Here is how I use cgroups on ubuntu.

Throughout this post, you will need to change the variable "$USER" to the user running the process

I added information for memory as well as that is going to be a FAQ, if you do not need it do not use it.

1) Install cgroup-bin

sudo apt-get install cgroup-bin

2) Reboot. cgroups is now located at /sys/fs/cgroup

3) Make a cgroup for your user (the owner of the process)

# Change $USER to the system user running your process.
sudo cgcreate -a $USER -g memory,cpu:$USER

4) Your user can them manage resources. By default users get 1024 cpu units (shares), so to limit to about 10 % cpu , memory is in bytes ...

# About 10 % cpu
echo 100 > /cgroup/cpu/$USER/cpu.shares

# 10 Mb
echo 10000000 > /cgroup/memory/$USER/memory.limit_in_bytes

5) Start your process (change exec to cgexec)

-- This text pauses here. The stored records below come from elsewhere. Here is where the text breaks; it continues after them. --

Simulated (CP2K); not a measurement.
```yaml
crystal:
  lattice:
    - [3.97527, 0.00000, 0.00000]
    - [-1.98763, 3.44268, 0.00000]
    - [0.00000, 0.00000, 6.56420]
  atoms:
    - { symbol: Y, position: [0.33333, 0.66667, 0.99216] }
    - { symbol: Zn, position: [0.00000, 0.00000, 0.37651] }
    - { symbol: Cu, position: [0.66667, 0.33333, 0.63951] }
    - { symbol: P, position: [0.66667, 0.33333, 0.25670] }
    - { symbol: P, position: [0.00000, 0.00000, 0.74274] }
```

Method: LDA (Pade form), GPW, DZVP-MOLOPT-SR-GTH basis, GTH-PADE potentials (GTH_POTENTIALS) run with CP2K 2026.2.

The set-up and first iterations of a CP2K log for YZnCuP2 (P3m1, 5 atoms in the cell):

# -g specifies the control group to run the process in
# Limit cpu
cgexec -g cpu:$USER command <options> &

# Limit cpu and memory
cgexec -g memory,cpu:$USER command <options> &

Configuration

Assuming cgroups are working for you ;)

Edit /etc/cgconfig.conf , add in your custom cgroup

# Graphical
gksudo gedit /etc/cgconfig.conf

# Command line
sudo -e /etc/cgconfig.conf

Add in your cgroup. Again change $USER to the user name owning the process.

group $USER {
# Specify which users can admin (set limits) the group
perm {    
    admin {
        uid = $USER;
    }
# Specify which users can add tasks to this group
    task {
        uid = $USER;
    }
}
# Set the cpu and memory limits for this group
cpu {
    cpu.shares = 100;
    }
memory {
    memory.limit_in_bytes = 10000000;
    }
}

You can also specify groups gid=$GROUP , /etc/cgconfig.conf is well commented.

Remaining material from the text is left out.